The Colorado Plateau Drought is part of the Sucker’s problem; but increasing water extraction by expanding agriculture and municipal development is the worse problem. Expanding agricultural and municipal development exacerbates global warming, gave me COPD and I can’t see the mountains on either side of the California Central Valley where I grew up except for short periods after rain.
But the principal restraint on my movement and quality of life is lack of money. In the same way the Sucker’s habitat is being reduced by growing extraction of water by huge, powerful entities, the wealth around me is being siphoned out of my communities and concentrated in fewer and fewer hands, impoverishing the neighborhoods, towns, counties, and state where I live.
Las Vegas demands more water every year from the Colorado River in the same way the various casinos of capitalism – from stocks and bonds markets and labor arbitrage to booms and busts in natural resources and agriculture, retail, and housing investment — keeps creating larger, more powerful, fewer financial corporations extracting more of the wealth from my world.
My political duties and rights are about as effective against this financial monopoly capitalism as the Sucker’s ability to swim fast is against the shrinking of the river.
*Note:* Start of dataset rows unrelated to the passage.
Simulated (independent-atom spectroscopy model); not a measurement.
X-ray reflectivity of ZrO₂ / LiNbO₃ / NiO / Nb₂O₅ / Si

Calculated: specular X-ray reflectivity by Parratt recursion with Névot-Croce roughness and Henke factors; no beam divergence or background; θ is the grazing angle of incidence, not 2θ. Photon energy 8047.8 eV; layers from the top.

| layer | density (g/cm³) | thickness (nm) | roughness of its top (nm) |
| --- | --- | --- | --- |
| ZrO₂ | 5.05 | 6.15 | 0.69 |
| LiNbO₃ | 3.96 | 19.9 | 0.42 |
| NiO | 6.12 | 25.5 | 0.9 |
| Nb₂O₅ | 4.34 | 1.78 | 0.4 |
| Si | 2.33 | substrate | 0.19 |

But, although our situations have great similarities, there are important differences between an American citizen and a fish. For example, the Colorado River Blue Sucker is listed as an endangered species. The American citizen is not. Several federal and state natural resource agencies are charged with defending endangered species across the board on absolutely each and every occasion when that defense does not in any way interfere with any economic activity, however idiotic it may be.
Witness the Department of Interior’s recent failure to discipline the Colorado River’s lower basin states to take less water, thus avoiding the danger of stopping the electricity generators in Glen Canyon and Hoover Dam. To secure western senators’ votes for the Inflation Reduction Act, The Biden administration gave these states a $4 billion bribe instead of mandatory water cuts. Municipalities and agribusiness will be properly rewarded for appearing to temporarily reduce their impacts on the river. And to add frosting, Interior Secretary Deb Haaland and Co. came Out West a week later to bestow an additional $310 million to combat “megadrought.” The administration evidently intends to forestall folks from raising the Stars and Bars over the entire Southwest before the midterms.
The federal government frequently has us cowboys out West choking on our chaw.
But, it is settled scientific doctrine that an American citizen is not a Sucker. It is a question of variables. The Colorado River Blue Sucker has limited variables, which makes it much more amenable to scientific investigation than human beings are. The Sucker is a fish and is wired to be no more than a fish with limited choices in life. It has evolved to live best in certain reaches of the Colorado River. Unfortunately for the Sucker, all this study may not help it avoid “extirpation” (the fancy word the US Fish and Wildlife Service uses for total wipeout of a species.) When the “X-word” is used, as it is in cases like the Delta Smelt and the San Joaquin Kit Fox, the end is nigh.
But a human being is a prodigy of variables, and because it is an American human being, a prodigy of contending creeds representing many collections of variables that reside in the human heart.
A random sample of American creeds, some living, some extirpated, would include: Wegun Tah (Pequot); Don’t Tread on Me; No Taxation without Representation; Tippecanoe and Tyler Too; 54-40 or Fight! Hoka Hey!(Lakota) Remember the Alamo; Deo Vindici (Confederate States of America); Remember the Maine; One Big Union; Geronimo; Viva La Raza; Make the World Safe for Democracy; We Shall Overcome; Beatitudes; The Best Defense: Preventative War; Faz Favor de Trabalhar Mais Depressa; You Will Not Replace Us; El Pueblo Unido No Sera’ Vencido; Stop the War on Women; My Flag, My Country. Your Approval is not Required; Sal Si Puedes; Si Se Puede; It All Hangs Together; Be There or Be Square; Black Lives Matter; Pride is about Love; …Carry On!
To conclude, just one example of the difference between the Citizen and the Sucker from local Colorado River history: American citizens continue to support spending of billions of dollars of public funds “to fix the Salton Sea.” Or at least if they disapprove, they aren’t able to stop this particular racket.
The Sea was formed a century ago when a canal built to siphon water out of the Colorado River for irrigation and municipal expansion in California broke and fresh water flowed out of it for two years, filling a vast depression in the desert in the southeast corner of the state.
Southern Californians flocked to the Sea in its early years. But, after decades of resort development and real estate speculation, its only remaining source of water, agricultural runoff, killed all the fish and the real estate value.
Today, the Salton Sea is a shrinking sump of agricultural waste-water pollution and no Blue Sucker would be caught dead in it.